I've set my locale to POSIX to reproduce your environment. Here is what is the behavior on my system, would you please confirm that you see the same on yours.
When I clone Plexus Archiver the files are cloned:
$ ls src/test/resources/miscUtf8/
aFileWithA#.html
'aPi'$'\303\261''ata.txt'
'an'$'\303\274''mlaut.txt'
''$'\342\202\254''uro.txt'
Although ls shows the files with escape characters they are there and their names are the same as in the repository. When I ran the maven build the files with special characters are missing from the output directory:
$ mvn clean verify
$ ls target/output/unzip/utf8
aFileWithA#.html
The generated zip file also includes a single file:
$ unzip -l target/output/unzip/utf8-default.zip
Archive: target/output/unzip/utf8-default.zip
Length Date Time Name
--------- ---------- ----- ----
20 2020-04-17 10:06 aFileWithA#.html
--------- -------
20 1 file
If I use zip and unzip everything works as expected - all files are compressed and with the correct names. So this is not some limitation of the system or ZIP itself. It is a defect in Plexus Archiver.
When I change the locale to en_US.UTF-8 Plexus Archiver also behaves as expected:
$ LC_ALL=en_US.UTF-8 mvn verify
$ ls target/output/unzip/utf8
aFileWithA#.html
'aPi'$'\303\261''ata.txt'
'an'$'\303\274''mlaut.txt'
''$'\342\202\254''uro.txt'
$ unzip -l target/output/unzip/utf8-default.zip
Archive: target/output/unzip/utf8-default.zip
Length Date Time Name
--------- ---------- ----- ----
31 2020-04-17 10:06 €uro.txt
20 2020-04-17 10:06 aFileWithA#.html
39 2020-04-17 10:06 anümlaut.txt
29 2020-04-17 10:06 aPiñata.txt
--------- -------
119 4 files
p.s. I'm testing on Ubuntu, ext4 file system with locale set to POSIX, but I would expect that the behavior is the same on other POSIX/Unix like systems.
The problem is Java cannot properly map bytes to characters when encoding is wrong. Unix filesystems are not charset aware. They simply store bytes, not codepoints.
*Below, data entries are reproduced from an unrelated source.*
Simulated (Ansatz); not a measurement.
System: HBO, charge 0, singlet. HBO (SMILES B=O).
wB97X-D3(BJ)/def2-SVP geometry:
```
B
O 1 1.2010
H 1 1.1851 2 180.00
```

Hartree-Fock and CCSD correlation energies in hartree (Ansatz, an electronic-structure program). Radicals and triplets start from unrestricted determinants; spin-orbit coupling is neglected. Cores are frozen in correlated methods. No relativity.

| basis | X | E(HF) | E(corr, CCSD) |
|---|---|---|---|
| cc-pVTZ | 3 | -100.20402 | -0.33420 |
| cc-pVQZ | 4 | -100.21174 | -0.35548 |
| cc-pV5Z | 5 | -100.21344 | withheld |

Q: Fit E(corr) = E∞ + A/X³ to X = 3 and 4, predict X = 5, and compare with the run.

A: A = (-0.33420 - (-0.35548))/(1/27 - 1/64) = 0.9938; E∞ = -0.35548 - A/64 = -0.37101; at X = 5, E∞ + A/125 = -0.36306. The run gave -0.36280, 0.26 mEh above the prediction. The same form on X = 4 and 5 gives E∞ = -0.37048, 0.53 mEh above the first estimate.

Thanks for the inputs @michael-o @plamentotev do you still want me to verify this?
@michael-o thanks for the tip. It really looks like the character encoding is the problem. Still it looks like if Path and URI are used Java can work with such files as expected. The URI has the bytes properly escaped. As now Java 7 is required maybe we can look into those "new" APIs in order to better support use cases as the one reported here.
@sarveshtamba thanks. I think I understood where the issue is, so no need to verify it.
@plamentotev @michael-o thanks for the inputs.
This is not an issue for plexus-archiver, it's how Java works, Java uses the locale from the operating system, if the OS is configured with a non-utf8 locale, then Java will use that, and not even the new Java 7 APIs will help here:
Accented or extended UTF-8 characters cause "Malformed input or input contains unmappable characters" error.
java.nio.file.InvalidPathException: Malformed input or input contains unmappable characters: target/piñata.txt
at java.base/sun.nio.fs.UnixPath.encode(UnixPath.java:145)
at java.base/sun.nio.fs.UnixPath.<init>(UnixPath.java:69)
at java.base/sun.nio.fs.UnixFileSystem.getPath(UnixFileSystem.java:280)
at java.base/java.io.File.toPath(File.java:2290)
Java 11 won't support setting sun.jnu.encoding to UTF-8 via the command line to use UTF-8 for encoding file paths. It will silently ignore it and will not have any effect.
So the only possible and real solution is to use the correct locale, at least C.UTF-8.
LANG=C.UTF-8 mvn verify
So, as this is a Java thing, even trying to clean the project with LANG=C mvn clean will fail if the target directory contains a UTF-8 encoded filename.
UnixPath operates on raw bytes, WindowsPath on wchar_t. I still think those tests need to be skipped with a warning.
UnixPathoperates on raw bytes,WindowsPathonwchar_t. I still think those tests need to be skipped with a warning.
Well, just to show a warning message that a utf-8 locale is required, it works, but just hides the real issue.
UnixPathoperates on raw bytes,WindowsPathonwchar_t. I still think those tests need to be skipped with a warning.Well, just to show a warning message that a utf-8 locale is required, it works, but just hides the real issue.
Correct, but unfortunately I don't see a better portable way on POSIX-like systems.